Senator McCain says U.S. national security depends on access to innovation

Senator John McCain (R-AZ).

Senator John McCain (R-AZ).

United States Senator John McCain (R-AZ), who is Chairman of the Senate Armed Services Committee, provided keynote remarks yesterday at the U.S. Chamber of Commerce in Washington, DC. Senator McCain’s remarks related to defense acquisition reform generally, but more specifically related to the need for the Department of Defense to streamline acquisition of new, innovative technologies.

McCain, who over the last several months has proposed sweeping acquisition reforms, told the audience that “our Defense Department has grown larger but less capable, more complex but less innovative, more proficient at defeating low-tech adversaries but more vulnerable to high-tech ones.” He would go on to explain that “the Department of Defense must be able to access innovation in areas such as cyber, robotics, data analytics, miniaturization, and autonomy – innovation that is increasingly likely not to come from Washington or the defense establishment.”

In one of the most illustrative comments, McCain said: “Innovation is measured in 18-month cycles in the commercial market. The Defense Department has acquisition cycles that can last 18 years.” Senator McCain would go on to point out that the Department of Defense “spent $46 billion between 2001 and 2011 on at least a dozen programs the never became operation.”

There is no doubt that the acquisition system employed by the Department of Defense is broken. Of course, with an agency as large as the Department of Defense, a woefully inadequate response to technological advances and adoption of cutting edge innovation should be anticipated.

Anyone who has ever done business, whether personal or professional, with the government has to know that a stark difference exists between government time and private sector time. There are no doubt numerous reasons for the lethargy of government, but with respect to innovation it is hardly surprising that the Department of Defense finds itself wholly incapable of existing in an innovation marketplace that Senator McCain rightly characterizes as being measured in 18 month increments.

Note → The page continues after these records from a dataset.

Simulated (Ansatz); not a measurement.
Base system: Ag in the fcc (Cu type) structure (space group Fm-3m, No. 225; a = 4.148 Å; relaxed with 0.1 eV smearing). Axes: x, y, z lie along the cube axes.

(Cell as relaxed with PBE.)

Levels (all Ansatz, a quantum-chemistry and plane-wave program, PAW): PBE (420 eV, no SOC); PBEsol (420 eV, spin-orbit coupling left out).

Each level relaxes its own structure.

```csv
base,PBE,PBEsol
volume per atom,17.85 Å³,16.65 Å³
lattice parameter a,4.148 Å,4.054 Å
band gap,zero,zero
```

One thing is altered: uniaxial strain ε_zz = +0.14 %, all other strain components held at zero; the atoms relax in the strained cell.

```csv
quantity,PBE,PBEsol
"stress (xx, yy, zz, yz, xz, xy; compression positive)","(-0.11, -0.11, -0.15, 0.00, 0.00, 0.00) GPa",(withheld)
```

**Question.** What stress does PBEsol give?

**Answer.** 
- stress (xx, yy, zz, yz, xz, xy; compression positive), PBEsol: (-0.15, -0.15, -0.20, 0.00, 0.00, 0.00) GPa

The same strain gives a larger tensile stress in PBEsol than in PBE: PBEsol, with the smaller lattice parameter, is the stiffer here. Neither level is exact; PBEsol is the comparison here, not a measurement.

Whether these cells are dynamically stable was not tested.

According to the Defense Department website, the U.S. defense apparatus has more than 1.4 million active duty military personnel, 718,000 civilian personnel, and 1.1 million National Guard and Reserve forces. This makes the Department of Defense the largest employer in the United States. To give additional perspective, the Pentagon has triple the floor space as compared to the Empire State Building.

The fact that large, established private sector companies lose the ability to innovate is well known. It is widely known that innovation overwhelmingly happens in small companies and entrepreneurial start-ups, in research labs and universities, sometimes even in the garages of the classic independent inventor, or the basement of a laid off engineer who finally has time to work on his own projects.

When any company gets too large it loses the ability to innovate. We have seen this play out over and over again throughout history. The most innovative breakthroughs almost universally come from small enterprises, research institutions and individuals. It is the rare exception when a large entity can come up with something truly revolutionary. One example of a large entity that continually pushes the envelope is IBM, but they are the exception not the rule. Despite IBM’s size they have long engaged in purely speculative research, which means a portion of the IBM R&D team intentionally operates as would an academic or research institution. But for every Watson innovated by a large company there will be dozens of revolutionary innovations made by much smaller enterprises.

As a company grows decision-making becomes remote and removed by layers of bureaucracy. Large, established companies in the technology sector tend to be publicly traded companies that have divergent interests and issues that require attention, but which also take management’s eye off the ball so to speak. These publicly traded companies also have shareholders to please, and most CEOs operate on a 3-year horizon, or less. A significant number of high tech CEOs operate on a quarter-to-quarter basis, chasing stock prices ever higher without a long-term plan, or even an intermediate plan. Of course, while innovation life cycles tend to last for 18 months, truly revolutionary innovation cannot happen in that short time frame. Paradigm shifting innovation requires many years of planning and a culture that will support the development life cycle.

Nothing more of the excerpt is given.